Thursday, July 21, 2011

Verisimilitude: Natural Romance

Reading thuRsday

Some years ago I attended a panel where Tracy and Laura Hickman, Lynn Kurland, Julie Wright, Stacy Whitman, Leslie Muir Lytle discussed romance.

I was particularly interested in their answers to the question, "How do you make a romance feel natural?"

Leslie Muir Lytle: Any setting and character can be romantic. If you know your characters, you'll know what will attract them.

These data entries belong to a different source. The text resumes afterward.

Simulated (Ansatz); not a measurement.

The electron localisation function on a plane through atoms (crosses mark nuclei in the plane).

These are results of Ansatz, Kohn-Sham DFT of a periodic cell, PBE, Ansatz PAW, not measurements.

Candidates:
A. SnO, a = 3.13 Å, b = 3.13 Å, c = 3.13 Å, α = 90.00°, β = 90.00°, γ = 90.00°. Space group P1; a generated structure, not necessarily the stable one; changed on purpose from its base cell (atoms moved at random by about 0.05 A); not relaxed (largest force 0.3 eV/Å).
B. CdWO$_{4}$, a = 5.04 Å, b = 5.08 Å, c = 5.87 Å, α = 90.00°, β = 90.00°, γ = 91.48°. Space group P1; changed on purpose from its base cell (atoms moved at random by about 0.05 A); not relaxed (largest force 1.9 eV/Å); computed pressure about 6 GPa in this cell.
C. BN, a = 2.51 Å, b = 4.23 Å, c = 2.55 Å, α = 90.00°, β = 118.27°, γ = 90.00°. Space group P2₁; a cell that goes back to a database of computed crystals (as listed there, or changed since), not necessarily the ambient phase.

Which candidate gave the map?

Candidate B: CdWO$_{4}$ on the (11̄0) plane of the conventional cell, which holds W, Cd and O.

Within the overall qualification of the Maslow Hierarchy of Needs (i.e.,  a couple probably won't worry about working out the nuances of their relationship during a gun battle), romance can blossom anywhere. Even though everyone laughs, the moment in The Empire Strikes Back right before Han is frozen in carbonite when Leia professes her love and Han says, "I know," is deeply romantic if you think about it from the perspective of two character who may never see each other again.

On the other hand, the accoutrements of romance--food, wine, music, low lights are likely to produce unnatural romance where the couple play their parts but their hearts aren't in it because, at best, they are in love with being in love.

Like the force, natural romance flows from the characters, not from the setting.

Stacy Whitman: Give your protagonists flaws, but don't make them superficial.

Perfect people are as unnatural as a perfectly romantic setting. Need I say more?

Stacy Whitman: If the romance is a subplot, it needs to have bearing on the story.

Romance isn't a condiment that you can add to a story to spice it up. Use sex for that--everyone else does--but, as Tracy Hickman observes below, don't mistake sex for romance.

Julie Wright: Tension/chemistry--the discovery of each other; getting to know one another; how to cope with each other; all the games they play to get to know each other (the mating dance).

Natural romance is a growing, dynamic thing. It's not an all or nothing affair. While there are certainly people who are like volatile chemicals together, swinging between the extremes of love and hatred because of the intensity of their passions, very few of those couples achieve a happily-ever-after (which, by definition, is a stable, committed relationship). Which is not to say couples developing a natural romance won't have their ups and downs, but that their overall trajectory is to grow closer over time.

Leslie Muir Lytle: Men are compartmentalized; Women related everything to everything else, creating emotional ties between things that men would never recognize as related.
Laura Hickman: Give equal time to both viewpoints

There are important, if sometimes subtle differences between the genders. A crucial part of coming together is learning to live with someone who can at times make you doubt the fact that you are members of the same species. Put another way, if your hero and heroine think and act exactly alike, you don't have a romance, you have a duet of narcissism.

Tracy Hickman: Romance isn't about sex--everything but the act of sex tells us about us as humans and about the characters.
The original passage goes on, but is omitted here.